Saturday, December 20, 2008

Neil Gaiman's Hanukkah Christmas

I know any number of Jewish people who keep kosher, but will make an exception for bacon, because it is such a great food that, well, how could ha-Shem object? Likewise, Christmas trees are another case for a special exemption, as Neil Gaiman has known from a very young age:


It was trees all the way, properly decorated ones, with tinsel and glass balls and a star on the top. We lobbied and we lobbied hard, and we would not give up. My parents would not countenance it. They had not had Christmas trees when they were children; instead, they had parents who disapproved of Christmas trees. You couldn't, my mother told us, be Jewish and have a Christmas tree.

I was a precocious child, and I had read widely, and I struck. "But it's not Christian," I said.

"I think you'll find it is, dear," said my mother. "That's why they call them Christmas trees, after all."

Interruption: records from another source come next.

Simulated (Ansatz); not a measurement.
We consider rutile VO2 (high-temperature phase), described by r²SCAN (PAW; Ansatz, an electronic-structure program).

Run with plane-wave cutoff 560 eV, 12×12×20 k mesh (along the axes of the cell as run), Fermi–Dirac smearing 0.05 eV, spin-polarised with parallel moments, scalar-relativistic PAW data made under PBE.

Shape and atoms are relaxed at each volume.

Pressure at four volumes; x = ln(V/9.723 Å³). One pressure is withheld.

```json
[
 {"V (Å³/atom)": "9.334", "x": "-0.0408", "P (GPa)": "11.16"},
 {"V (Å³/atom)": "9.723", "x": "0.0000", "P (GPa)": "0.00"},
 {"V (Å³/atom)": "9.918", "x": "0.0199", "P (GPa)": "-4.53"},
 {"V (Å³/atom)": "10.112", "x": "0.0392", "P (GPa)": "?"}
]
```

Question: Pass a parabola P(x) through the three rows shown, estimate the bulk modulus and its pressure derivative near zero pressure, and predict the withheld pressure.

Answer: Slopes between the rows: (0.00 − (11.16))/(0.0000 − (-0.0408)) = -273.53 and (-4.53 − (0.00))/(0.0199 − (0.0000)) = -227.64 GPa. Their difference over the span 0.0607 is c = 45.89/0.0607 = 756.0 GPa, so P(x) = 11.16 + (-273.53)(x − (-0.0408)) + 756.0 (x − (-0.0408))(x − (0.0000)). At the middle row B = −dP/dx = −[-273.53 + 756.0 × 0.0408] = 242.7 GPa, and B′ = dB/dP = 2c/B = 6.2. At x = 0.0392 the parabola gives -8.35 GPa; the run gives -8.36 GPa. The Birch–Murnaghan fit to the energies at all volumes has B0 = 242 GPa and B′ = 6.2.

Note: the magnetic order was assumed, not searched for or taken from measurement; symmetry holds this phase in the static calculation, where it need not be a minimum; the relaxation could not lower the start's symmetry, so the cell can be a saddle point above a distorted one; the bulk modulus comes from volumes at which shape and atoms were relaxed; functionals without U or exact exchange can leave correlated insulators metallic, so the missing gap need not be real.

"They are actually," I told her, proudly, and precociously, "a pagan relic. The trees. The thing of people bringing trees into houses at the winter solstice and decorating them has nothing at all to do with Christianity. It's from pagan times."

I'm not sure why it was better to be a pagan relic, but I hoped it was, and it seemed to shake my mother's certainty. Like my teacher, she knew better than to argue
theology with an eight-year-old.

Whether it was, as I thought at the time, my precocious argument or (more probably in retrospect), my sisters' huge, pleading eyes and trembling lower lips, I do not know, but my father went to the local market and picked out a Christmas tree for us and brought it home. We decorated 'it, and were content. Having won the Christmas tree battle, we had, somehow, won the Christmas war.